Storing dates in Drupal Schema API

Filed under: drupal, web development — jaydublu @ 6:25 pm

This one caught me out for a good while - I’ve got my own data stored in a database using Drupal’s Schema API and one field I want is a date, so I used the ‘datetime’ type. But whenever I came to use a value anywhere I couldn’t get any of Drupal’s date formatting functions to work - they were expecting a unix timestamp (makes sense) but the Schema API uses ‘datetime’ as a field type on MySQL so was getting a MySQL date string in return.

The answer was not to use datetime as a schema type, but int, and when passing data make sure you pass a timestamp. format_data() and views_handler_field_date etc. will then work as expected.

But it makes you wonder who left this mantrap lying around for foolhardy developers like me to fall into?

Drupal Views bulk export

Filed under: drupal, web development — jaydublu @ 5:06 pm

I’ve been using Drupal in earnest since the New Year, and I have to say that I wish I’d discovered it sooner. It’s by no means perfect, but I think perfection is impossible with CMS systems and it’s doing everything I need it to.

Initially I was sceptical about using the Views module - I was thinking that Views are just for people who can’t be bothered to do proper PHP, but then I got into them and discovered the power and simplicity, and I have to say my first approach to most content display challenges in Drupal now tends to use Views.

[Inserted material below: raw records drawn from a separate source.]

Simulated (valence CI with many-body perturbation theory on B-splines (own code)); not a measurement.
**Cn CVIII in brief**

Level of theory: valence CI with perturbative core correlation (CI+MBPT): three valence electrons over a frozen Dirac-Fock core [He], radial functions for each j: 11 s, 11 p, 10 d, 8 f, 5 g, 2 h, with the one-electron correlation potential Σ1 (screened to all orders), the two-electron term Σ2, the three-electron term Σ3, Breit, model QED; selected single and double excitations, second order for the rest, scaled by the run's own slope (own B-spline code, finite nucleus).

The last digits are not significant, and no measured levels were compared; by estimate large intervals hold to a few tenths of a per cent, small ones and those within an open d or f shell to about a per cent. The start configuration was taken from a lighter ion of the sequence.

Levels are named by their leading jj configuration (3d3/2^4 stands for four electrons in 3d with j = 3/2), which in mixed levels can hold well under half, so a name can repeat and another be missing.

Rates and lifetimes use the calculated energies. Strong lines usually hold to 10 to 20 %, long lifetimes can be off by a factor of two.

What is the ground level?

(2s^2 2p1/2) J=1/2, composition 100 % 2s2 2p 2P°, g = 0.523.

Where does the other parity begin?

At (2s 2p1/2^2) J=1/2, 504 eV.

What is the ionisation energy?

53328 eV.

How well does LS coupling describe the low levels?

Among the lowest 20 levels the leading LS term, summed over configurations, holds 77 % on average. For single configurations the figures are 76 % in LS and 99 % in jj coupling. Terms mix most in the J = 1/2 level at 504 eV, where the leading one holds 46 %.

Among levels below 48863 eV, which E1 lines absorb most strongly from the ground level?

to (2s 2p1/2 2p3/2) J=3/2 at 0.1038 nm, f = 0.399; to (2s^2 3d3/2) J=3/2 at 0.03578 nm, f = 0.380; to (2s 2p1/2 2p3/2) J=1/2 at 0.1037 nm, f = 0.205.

But this leads on to one of my biggest gripes about Drupal - how much of the site configuration is stashed in the database where there is little accountability or control - I much prefer having files in the filesystem where you can use Version Control.

Then I discovered bulk export which does all of that - and it makes a big difference in safe use of Views. This is how I’ve done things several times now quite successfully:

  • Carry out rapid development using the Views UI as normal.
  • Enable the Views Exporter module - this turns on the ‘bulk export’ tab under ‘tools’ in the Views admin
  • In Site Building > Views > Tools > Bulk Export, select the views that you want to export, and enter the name of the module you want to store the views code in and hit ‘export’
  • Follow the instructions on the next page to add snippets to the .info and .module files, and to create the .views_default.inc file
  • In Site Building > Views > Tools > Basic, click ‘Clear Views Cache’ button
  • The right hand-most link against the views you exported in the admin list should now have changed from ‘delete’ to ‘revert’ - go ahead and ‘revert’ all the views you exported

That’s it - simples!

If you need to make any changes to exported Views, there are two approaches:

  1. Modify the exported php directly in the .views_default.inc file - these changes should be immediately reflected on the site, but you might need to hit ‘Clear Views Cache’ just to be sure.
  2. Use the Views UI, and re-export the views again, save the updated .views_default.inc file, then hit ‘revert’ on the list to use the file version

I’ve found it very useful when there are two or more enviornments being used for development (e.g. dev and live) to be able to spot that a local change has been made to an exported view by the presense of the ‘revert’ link - using diff on exports gives you a clue to what setting changed - a bit fiddly but not as bad as trying to go through every setting the UI one at a time to spot the difference. It’s also very reassuring to have Subversion (or your vrsion control system of choice) keep all your various environments in sync.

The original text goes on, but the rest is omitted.